No country is more central to American economic anxieties than China. The nation represents serious economic competition — its rise looms on the horizon, challenging the United States’ status as the world’s largest economy, portending and reinforcing fears of American decline.

Those worries over China’s power began in the 1990s. After a decade of fears about the rise of Japan and Germany proved unfounded, Americans saw a growing number of factories shutter at home as manufacturing jobs moved to Asia and Latin America. Meanwhile, Chinese imports saturated their everyday lives.

The painful process of deindustrialization at the end of the 20th century decimated the U.S. middle class and left widespread anxiety in its wake. Donald Trump’s “Make America Great Again” campaign slogan tapped into this sentiment, conveying nostalgia for an imagined period in American history: a time when the United States was the uncontested leader in global trade, before its economic predominance seemed under threat, before its jobs went overseas, before cheap commodities bombarded its markets.

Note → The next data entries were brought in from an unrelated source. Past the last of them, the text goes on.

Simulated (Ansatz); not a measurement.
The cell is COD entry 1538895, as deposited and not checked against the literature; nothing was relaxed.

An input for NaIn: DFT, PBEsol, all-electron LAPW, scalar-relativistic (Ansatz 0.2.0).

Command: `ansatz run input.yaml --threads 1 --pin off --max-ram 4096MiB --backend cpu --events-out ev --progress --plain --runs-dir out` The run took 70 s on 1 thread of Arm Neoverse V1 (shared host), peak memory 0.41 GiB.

To most Americans, the insatiable demand for Chinese products seems like a relatively recent phenomenon, a function of the post-1970s desire for cheap disposable consumer goods. Some leaders fear that American consumption habits will cause irreparable trade deficits. However, this view that American consumption of foreign goods has reached unprecedented levels stems from a myopic understanding of U.S. history, one where North Americans only began trading with Asia after pushing westward across the continent by the mid-19th century.

If we look at the long history of U.S.-China trade relations, we see that Asian trade has deeply affected North Americans’ lives since the 17th century. Colonists exhibited a voracious appetite for Chinese goods, especially tea, silk and porcelain. Indeed, European demand for alternative routes to Asia drove Christopher Columbus’s voyages to the New World. Spanish conquistadors subdued Mexico and Peru and enslaved indigenous people to mine silver, and Spanish navigators tracked the trade winds necessary to cross the Pacific to ship silver — all so they could buy sought-after Chinese goods.

Long before the United States became a nation, Asian producers and consumers economically integrated places like Boston, Philadelphia and New York into a larger world economy. Chinese commodities even struck at the core of colonial disputes during the American Revolution when Boston Tea Partiers dumped Asian tea into the harbor to protest British taxes.

Americans keenly responded to the demands of China’s markets and avoided the more abrasive tactics of their navy-backed British rivals. They traded with Native Americans for sea otter furs, Hawaiians for sandalwood, Mariana Islanders for sea slugs — whatever items China most coveted. Some American traders even donned Manchurian hairdos and silken robes. They courted Chinese merchants and went into business with them.

But China’s relations with the outside world changed rapidly over the 19th century, laying the groundwork for how many Americans view the issue today. In 1793, the Qing emperor refused foreign requests to lift restrictions limiting external trade, claiming his “Celestial Empire” had “no need to import the manufactures of outside barbarians.” After two defeats in the Opium Wars of the mid-19th century, the emperor capitulated and ceded to most foreign demands.

Europeans transformed their calls for free and open access to China’s markets into outright military aggression and colonization. China’s “century of humiliation” followed with internal rebellions and foreign interventions tearing its social fabric asunder. This turmoil contributed to the rise of the Communist Party in 1949 and its decision to close the Chinese economy. But in the 1970s and 1980s, when Deng Xiaoping’s Communist Party reformed the economy to expand China’s manufacturing base, Americans quickly began to devour the cheap exports that flooded world markets. This process accelerated over the next two and half decades.

In 2016, China’s economic rise became a topic of political debate, ending in the withdrawal of the United States from the Trans-Pacific Partnership, an association ironically developed to counter China’s economic power. Under the Trump administration, the United States has imposed tariffs on various Chinese exports, including steel and aluminum. Tensions continue to grow as each nation threatens to impose additional tariffs on the other.

In the late 18th century, Americans secured favorable trade terms with Chinese merchants by being savvier and more innovative than their British counterparts. Their autonomy from Old World empires allowed them to strike compromises, form partnerships and exhibit flexibility with Chinese merchants. American traders stunned their British rivals by transporting cargo faster and more efficiently than their national monopolies. Within two decades, the China trade helped Americans establish economic sovereignty as a new nation.

Future American political leaders should follow that example and position the United States within a global market centered on Asia. The history of U.S.-China relations reveals both the problems with protectionism and opportunities that accompany versatility. Indeed, trade with China could again be the key to a prosperous American future just as many Americans believed it to be over two centuries ago.